November 20, 2023:
Hannah Neeleman, the Juilliard-trained dancer turned homesteading influencer better known as Ballerina Farm, announced in October that she was pregnant with her eighth child.
Wearing a flowing prairie dress and a cozy-looking sweater, Neeleman appeared with her husband, Daniel, in an Instagram video shot in their rustic-chic Utah kitchen. She cradled her belly. He cradled a large bowl, which may or may not have been full of sourdough.
Neeleman, who posts beautifully lit videos of farm and family life (sometimes with a few dance steps thrown in) to her 7.3 million Instagram followers, isn’t the only influencer shouting out an addition to an already large family. JD and Britney Lott, who chronicle their adventures traveling in a bus with their seven kids, posted in September that an eighth was on the way. The de la Motte family, who regale TikTok audiences with their string concerts, announced in August that “Baby #11” was coming soon.
Families like theirs — ones that could field a full baseball team — are racking up billions of views on TikTok and Instagram. The current vogue for 10-person family dances and morning routine videos for a brood of 12 is a product of the particular time in which we live, experts say. The birthrate is falling, having even one kid can be ruinously expensive, and long or unpredictable work hours limit the amount of time most people can spend with their families. The average American woman had three children in 1950, a number that has declined to about 1.6 today.
In this landscape, watching videos of big families can be a way of gawking at an unfamiliar spectacle, soothing (or triggering) our own anxiety, and sampling a domestic experience many of us will never have. Viewed with a critical eye, these accounts can tell us something about what we value as a society — and what we need to value more highly.
American audiences have always had a fascination with big families, both real and fictional. They turned out in droves to see the 1959 musical — and 1965 film — The Sound of Music, about a plucky nun who becomes governess to the seven singing von Trapp children (both are based on a true story, and there were 10 kids, not seven). The 1948 novel Cheaper by the Dozen (also based on a true story), about two “efficiency experts” who have 12 children, was adapted into a film in 1950, then again in 2003, then again in 2022.
Real-life big families, from the Dionne quintuplets (born in 1934) to the McCaughey septuplets (born in 1997), have also become subjects of cultural obsession. The reality show Jon & Kate Plus 8, about a family with a set of twins and a set of sextuplets, premiered in 2007 and ran in some form for 10 years. 17 Kids and Counting launched in 2008 and focused on Michelle and Jim Bob Duggar and their growing family. (The family would grow to 19 before the show was canceled in the wake of sexual abuse allegations against Josh Duggar, the family’s eldest son.) And in 2009, Natalie Suleman became a tabloid fixation after she gave birth to octuplets (she already had six other children).
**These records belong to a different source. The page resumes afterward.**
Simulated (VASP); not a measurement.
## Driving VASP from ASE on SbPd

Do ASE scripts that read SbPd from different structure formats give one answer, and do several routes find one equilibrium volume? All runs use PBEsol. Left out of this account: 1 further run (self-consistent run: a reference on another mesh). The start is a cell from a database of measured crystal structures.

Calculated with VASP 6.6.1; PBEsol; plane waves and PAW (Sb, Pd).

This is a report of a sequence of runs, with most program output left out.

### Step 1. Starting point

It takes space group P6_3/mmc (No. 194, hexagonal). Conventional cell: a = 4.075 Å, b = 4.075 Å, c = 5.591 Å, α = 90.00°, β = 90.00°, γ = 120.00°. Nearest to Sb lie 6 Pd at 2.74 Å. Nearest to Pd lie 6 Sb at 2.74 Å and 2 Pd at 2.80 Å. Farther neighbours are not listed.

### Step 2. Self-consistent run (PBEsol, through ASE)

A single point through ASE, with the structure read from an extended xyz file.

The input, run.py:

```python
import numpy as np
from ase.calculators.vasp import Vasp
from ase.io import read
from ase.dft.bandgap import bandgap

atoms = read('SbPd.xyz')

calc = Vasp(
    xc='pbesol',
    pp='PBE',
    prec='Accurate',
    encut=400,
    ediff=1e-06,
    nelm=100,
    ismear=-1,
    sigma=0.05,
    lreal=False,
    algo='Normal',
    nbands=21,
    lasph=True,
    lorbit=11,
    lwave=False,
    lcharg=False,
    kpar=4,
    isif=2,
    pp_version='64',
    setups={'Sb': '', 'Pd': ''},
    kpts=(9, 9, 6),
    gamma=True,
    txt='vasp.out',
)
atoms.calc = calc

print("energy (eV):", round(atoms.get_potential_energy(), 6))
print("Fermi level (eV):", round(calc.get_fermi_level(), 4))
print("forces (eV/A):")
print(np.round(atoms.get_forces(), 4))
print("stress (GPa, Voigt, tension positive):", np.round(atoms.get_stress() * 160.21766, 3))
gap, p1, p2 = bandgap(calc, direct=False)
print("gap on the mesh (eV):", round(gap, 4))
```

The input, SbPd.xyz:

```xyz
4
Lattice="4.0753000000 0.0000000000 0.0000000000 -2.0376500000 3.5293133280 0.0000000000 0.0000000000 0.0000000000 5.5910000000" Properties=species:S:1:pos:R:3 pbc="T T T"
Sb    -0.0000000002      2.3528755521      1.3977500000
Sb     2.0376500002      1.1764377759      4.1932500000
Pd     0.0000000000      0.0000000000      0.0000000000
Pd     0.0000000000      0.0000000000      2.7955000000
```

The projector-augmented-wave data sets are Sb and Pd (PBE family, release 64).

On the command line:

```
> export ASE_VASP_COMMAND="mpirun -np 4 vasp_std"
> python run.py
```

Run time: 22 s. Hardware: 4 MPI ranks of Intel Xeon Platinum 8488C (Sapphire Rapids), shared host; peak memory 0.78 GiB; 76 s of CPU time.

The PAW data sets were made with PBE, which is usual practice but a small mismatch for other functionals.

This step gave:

In the past, a family needed to somehow catch the eye of network executives in order to get a reality show like 17 Kids and Counting, said Laura Vanderkam, a time management expert and mother of five who has written about large families. But now, someone like Alicia Dougherty, who posts TikTok videos of the meals she prepares for her 11 kids, can simply start uploading without barriers or gatekeepers.
Not every parent with a TikTok account and a demanding kitchen routine will match Dougherty’s 6.2 million followers, but content about large families is undeniably popular. According to TikTok, the hashtag #bigfamily got 2.7 billion views in the past year, while #largefamily got 1.1 billion. “People are always fascinated by anyone who is countercultural,” Vanderkam said, and “we’re definitely at a moment of small families.”
Neeleman, for her part, has become a cottage industry and a strand of cultural criticism unto herself. A homesteading, homeschooling Mormon mom who quotes the Bible and can usually be found feeding the livestock or gathering farm-fresh eggs with two or more kids in tow, she’s been called “the ur-tradwife of Instagram.”
Neeleman is more mainstream influencer than true tradwife — short for traditional wife —adept at selling her brand to a wide audience (though there is a significant overlap between big-family influencers and tradwives, many of whom eschew birth control and extol the virtues of having many kids).
Dressed in earth tones and muted florals, she bakes, arranges flowers, and prepares dishes using her farm’s pork and beef, available for purchase on the Ballerina Farm website alongside sourdough starter and a variety of branded merch. Her life, though “imperfect” in certain picturesque ways (flour on her apron, strands of hair escaping from her braid), always looks gorgeous, with perfect light, fresh lilacs, and kids who help with the chores. The implication is that one can raise seven (soon to be eight) children and barely break a sweat. “The lifestyle she portrays” could be described as “care work as elegance,” said Meg Conley, who writes about care, capitalism, and the home. (Ballerina Farm declined Vox’s request for comment in an unsigned email, explaining that “Hannah and Daniel have their hands full wrangling kids and cattle.”)
On one level, the draw of content like Neeleman’s or Dougherty’s is pretty uncomplicated. “It’s just visually cool to look at lots of cute children,” Vanderkam said. The logistics of caring for those children can also be entertaining for their very extremity: Dougherty’s sped-up videos show her preparing a kiddie pool full of nachos or an entire table covered in spaghetti and meatballs. “Making one sandwich is not that interesting,” Vanderkam points out, but making 11 sandwiches at once is a bona fide spectacle.
There has always been an element of gawking in Americans’ interest in very large families. It’s in Suleman’s tabloid nickname, “Octomom,” and the constant criticism she received after having octuplets. It’s in the comments on Neeleman’s recent pregnancy announcement, which, among the well-wishes, include responses like, “Don’t they watch the news, do they care for the environment, are they religious nuts? … Why oh why …”
While some people may be hate-watching Neeleman’s blissful baking-with-baby videos, others are just trying to figure out how she makes it all work.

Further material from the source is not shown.